Open Letter to the Secretary of the Department of Homeland Security Jeh Johnson

I graduated from Riverside High School on June 8. As my classmates and I walked across the stage at Cameron Indoor Stadium, we graduated with one less student.

For Wildin Acosta, June 8 was the day he saw his dreams of graduating from high school slip through his hands. It was the day that Wildin's goal of becoming an engineer felt even more unreachable.

June 8 was just like the previous 163 days that Wildin sat in his cell at the Stewart Detention Center in Lumpkin, Georgia. There he has been mistreated and emotionally and mentally drained. He continues to live in unhealthy conditions for a teenage boy and receives absolutely no schooling.

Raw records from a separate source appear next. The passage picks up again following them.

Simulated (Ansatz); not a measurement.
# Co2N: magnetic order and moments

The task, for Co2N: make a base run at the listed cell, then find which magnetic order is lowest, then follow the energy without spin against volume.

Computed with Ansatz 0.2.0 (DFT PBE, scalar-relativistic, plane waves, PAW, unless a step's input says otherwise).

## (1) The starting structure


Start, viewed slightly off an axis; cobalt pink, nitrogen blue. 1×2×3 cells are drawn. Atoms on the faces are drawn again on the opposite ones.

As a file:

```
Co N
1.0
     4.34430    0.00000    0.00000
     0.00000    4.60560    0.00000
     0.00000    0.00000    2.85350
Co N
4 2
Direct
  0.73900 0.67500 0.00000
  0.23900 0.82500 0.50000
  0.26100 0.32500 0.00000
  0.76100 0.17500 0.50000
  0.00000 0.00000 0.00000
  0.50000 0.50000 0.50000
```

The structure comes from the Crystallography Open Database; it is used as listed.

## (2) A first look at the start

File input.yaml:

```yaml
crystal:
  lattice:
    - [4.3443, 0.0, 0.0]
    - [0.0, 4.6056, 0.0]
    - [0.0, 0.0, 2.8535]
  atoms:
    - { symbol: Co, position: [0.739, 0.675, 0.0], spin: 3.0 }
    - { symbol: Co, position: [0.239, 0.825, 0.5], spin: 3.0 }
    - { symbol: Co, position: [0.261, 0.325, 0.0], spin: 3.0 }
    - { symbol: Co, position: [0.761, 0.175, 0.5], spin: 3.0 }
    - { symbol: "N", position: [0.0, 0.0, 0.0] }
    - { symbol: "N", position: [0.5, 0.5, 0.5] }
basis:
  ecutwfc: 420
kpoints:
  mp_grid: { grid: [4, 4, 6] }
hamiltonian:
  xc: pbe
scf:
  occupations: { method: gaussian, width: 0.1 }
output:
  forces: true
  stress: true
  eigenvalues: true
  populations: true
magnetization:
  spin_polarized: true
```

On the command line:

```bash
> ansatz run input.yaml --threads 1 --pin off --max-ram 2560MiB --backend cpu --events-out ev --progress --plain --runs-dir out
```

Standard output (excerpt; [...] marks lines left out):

I traveled to Washington D.C. in May to speak on Wildin's behalf at a Congressional briefing and spoke with several members of Congress and the Department of Education and met several of your assistants from the Department of Homeland Security. My three classmates and I explained to your staff members as well as to members of Congress, White House staff members, and Secretary of Education John King that Wildin is receiving no lessons or educational opportunities other than the homework that his teachers send him while he is at Stewart. Despite your staff being aware of this, you continue to detain Wildin.

I heard time and time again, including from your staff, that immigration reform is a monstrous task and that many of the people in power, including you, Secretary Johnson, are only following the law. As much as I agree with the statement that immigration reform needs to take place, large scale immigration reform is not what I am writing to you about today.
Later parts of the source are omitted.